Let’s zoom in and take a closer look at the various parts of the bike.
Lots of photos in this post. When we were looking at what eBike to buy, we read a lot on the Electric Bike Review forum. They also have a great YouTube channel too - Court, the host, is the master of providing lots of detail about each bike he reviews. Same goes for Citrus Cycles in Canada. We liked seeing the various parts of each bike up close. So let’s pay it forward and do the same with this post.
We'll look at each area of the bike and provide a gallery of photos that highlight the quality of the components being used. In case it’s not obvious from the photo above, we went for the dual battery option. But you can take the second one off and ride with just the on-board battery.
The frame and its geometry are unusual. The R&M Culture model shares a similar design, but there’s no doubt this frame style is a head turner. It might even be the only step-through bike with full suspension. The deep sea blue colour is tricky to see. But we like it. The rack is equally unusual and helps complement the frame. Plus it’s suspended so there’s no bumping or jarring for whatever’s attached to it. We’re still getting a kick out of watching each other ride and seeing that back wheel move up and down while the rider and rack remain level.
We only have a couple of minor gripes. It would have been great to have chosen different colours, and there are no bottle holder lugs, due to the frame design. But neither are deal breakers.
Tyres and Wheels
When you first see the wheels and tyres, they’re a bit of an eyebrow raiser! They look aggressive and very capable. But why put them on this bike and not reserve them for a mountain bike? On the forums, these tyres are a hot topic. Should they be swapped for a smoother tread tyre? Are they noisy? Will they slow you down? Interestingly though, the Schwalbe Rock Razors are listed as a semi-slick. We love them so far. You feel confident on all surfaces (although we’ve not tried them on mud yet). There’s negligible road noise and rolling resistance is minimal.

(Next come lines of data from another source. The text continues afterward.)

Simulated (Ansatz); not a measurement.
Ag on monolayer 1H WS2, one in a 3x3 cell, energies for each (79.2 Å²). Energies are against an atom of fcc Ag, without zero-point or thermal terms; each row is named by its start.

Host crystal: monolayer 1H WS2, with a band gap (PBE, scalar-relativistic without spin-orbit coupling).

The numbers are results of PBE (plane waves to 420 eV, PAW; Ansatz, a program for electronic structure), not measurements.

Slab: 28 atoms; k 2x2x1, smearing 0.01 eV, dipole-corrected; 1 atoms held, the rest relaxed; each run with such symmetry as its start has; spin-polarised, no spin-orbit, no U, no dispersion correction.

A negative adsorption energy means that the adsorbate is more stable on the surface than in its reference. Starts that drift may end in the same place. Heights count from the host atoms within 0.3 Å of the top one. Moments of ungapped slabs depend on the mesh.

Only one minor gripe. On one of the bikes we just happened to notice the rear tyre is the wrong way round - there’s a rotation direction on these kinds of tyres (pretty hard to spot). We’ll get that sorted at the first service.
We’ve not been out after dark yet, so our experience is limited to using them during the day. But we’ve decided that we’ll use them whenever we’re riding on regular roads to make ourselves more visible. Melbourne does have a great bike culture, but we’ve enough experience to know that it’s not universal. There are still plenty of drivers (and elements of the mainstream media) that have a healthy disdain for cyclists, plus some aren’t really paying attention. We always abide by the rules of the road and never cut through lights, but some bikers do and that’s what is often picked up by the media.
The best thing about the lights is that you control them via the Intuvia display. Not more stopping and fiddling with buttons. The front light has a dipped beam and main beam which is super bright - controlled via an additional button on the handlebars. The rear light is also connected to the brakes. This must be one of only a few bikes with brake lights. Which is another reason we switch the lights on when on normal roads.
The Engine and Gears
The Bosch motor is largely invisible. It makes a slight whirring noise but it’s not that noticeable. We’ll do a separate post on the different levels of assist, because we’re still getting a handle on that side of things. But… we love the E-14 Rohloff. It’s so easy to use. It changes down automatically to a lower gear when you stop so you’re not struggling to get started again. We’ve probably spent most of the time in gears 9 and 10 (there are 14) when we’re riding at speed on the flat. Because the law in this part of the world restricts pedal assist bikes to 25Km/h of assist, the higher gears are only really going to be used under full human power.
We also like the belt drive. No more grease and oil, or getting clothing caught up as you cycling.
The Suspension and Brakes
The Magura disc brakes are really nice to use. There’s a lot of control because unlike our old acoustic bikes, it’s not just no brakes, then full brakes. It’s more gradual. You can apply the pressure gradually and it feels very connected. The suspension is for us, a bit trickier. We’ve not had suspension before and this is a big difference. Both the front and the rear have two things to manage: air pressure and rebound. At this early stage, to us this is like a black art. We’ve been playing with the settings, but we’re still a little confused. We’ll do a post in the future that looks at this in more detail. The cool thing is that you get a small suspension pump with R&M.
No gripes other than being confused. But that’s our problem.
The Controls and Security
This is an area that differs the most from a regular bike. We’re still getting accustomed to it all. That being said, it’s all within easy reach and the display is excellent. Visible in full sunlight, which is just as well here in Melbourne. Plus there’s a back light for when it gets darker. It also works if you’re wearing polarised lenses. This is something we’ve noticed with our phones - the screen is almost impossible to read. But not the Intuvia.
The supplied lock is a hefty beast. We’ve not left it with the alarm on just yet. If we stop, we’ve always got the bikes in sight. One thing we do like is that you only get one key for the lock itself and the two locks for the batteries. Very convenient. One lock to rule them all!